It is the dead of winter in Russia, at the height of the Nazi siege of the city of Leningrad during World War II. As German forces surrounded the city for 900 days, they choked off supplies to the point where 17-year-old Lev Beniov and friends eat “library candy” made from book bindings and bread made mostly from sawdust. They walk on the south side of the street because it’s safer during Nazi bombing raids. Schools and markets are closed, and life as they previously knew it is at a standstill. Lev’s mother and sister have fled to the countryside, where they thought they’d be safer, but Lev has dreams of being a wartime hero.
When Lev and his friends loot the corpse of a German paratrooper who falls near their apartment building, he is arrested and thrown into prison expecting to face the firing squad in the morning. (With the military overwhelmed and the police ranks decimated, there is no time for due process in Leningrad). Lev and his cellmate, Kolya, a handsome soldier who deserted his unit, are spared death for a very absurd mission: find a dozen eggs to make a wedding cake for the daughter of a Russian colonel, whose family thrives while the city around him starves.
The mission takes Lev and Kolya all over the city, where they encounter black marketeers and a couple whose hunger has driven them to extremely gruesome measures. Eventually, they head outside the city into German-held territory, and the quest for eggs becomes entwined with a life and death struggle against the enemy. Lev and Kolya join forces with Russian partisans intent on killing the leader of a Nazi death squad which has burned villages, turned teenage girls into prostitutes and murdered hundreds of innocent men, women and children. The climactic confrontation is tense and thrilling.
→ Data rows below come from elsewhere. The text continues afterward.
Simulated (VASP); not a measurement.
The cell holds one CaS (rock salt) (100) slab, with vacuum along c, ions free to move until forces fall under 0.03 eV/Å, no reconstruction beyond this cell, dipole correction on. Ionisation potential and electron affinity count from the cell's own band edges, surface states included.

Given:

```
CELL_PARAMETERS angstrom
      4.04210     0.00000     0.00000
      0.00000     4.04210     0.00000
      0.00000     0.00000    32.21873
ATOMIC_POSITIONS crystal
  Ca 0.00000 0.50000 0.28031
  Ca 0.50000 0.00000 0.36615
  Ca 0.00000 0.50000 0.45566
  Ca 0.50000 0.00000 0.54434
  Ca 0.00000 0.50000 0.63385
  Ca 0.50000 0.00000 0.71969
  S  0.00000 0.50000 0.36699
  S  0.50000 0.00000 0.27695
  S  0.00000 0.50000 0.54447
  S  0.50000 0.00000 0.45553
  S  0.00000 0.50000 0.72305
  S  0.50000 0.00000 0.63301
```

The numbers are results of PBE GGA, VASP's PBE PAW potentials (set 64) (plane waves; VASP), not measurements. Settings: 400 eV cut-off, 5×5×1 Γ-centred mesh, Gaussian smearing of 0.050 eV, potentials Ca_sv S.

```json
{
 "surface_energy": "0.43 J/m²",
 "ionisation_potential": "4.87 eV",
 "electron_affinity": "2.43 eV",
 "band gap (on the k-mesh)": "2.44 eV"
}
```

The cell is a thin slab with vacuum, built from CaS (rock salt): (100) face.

City of Thieves, by David Benioff, is historical fiction that gives readers a look into what life was like during the siege of Leningrad, one of the most famous conflicts of WWII. While following Lev and Kolya on their search for eggs, you will learn about Russian military tactics, the barbarity of the German invaders and the callousness of soldiers on both sides of the conflict. You will witness the inhumanity of war.
The novel is also a coming-of-age story as Lev wages an inner battle between courage and fear, a desire to live and an inability to face any more heartache. Lev also struggles between patriotism and disdain for Russia, a country in which his poet father was killed as an enemy of the state by tyrannical leader Stalin. His relationship with Kolya, who is just a few years older but ages more experienced in life, is both serious and darkly comical as they talk about literature, women and bodily functions.
I found the book interesting for the look into history, but I also enjoyed the adventures (or misadventures) of Lev and Kolya. They had the same love-hate rapport of many duos in books, TV and movies such as “21 Jump Street” or “The Other Guys” — albeit in much darker circumstances. Even though the book only covers about a week in their lives, I became very invested in them, cheering for them in dire situations, groaning over their missteps, and mourning their devastating losses. The ending is bittersweet, not quite happy but not entirely tragic either.
City of Thieves is 258 pages. I recommend the book for readers interested in history (especially World War II or Russia), as well as for anyone who likes adventure stories.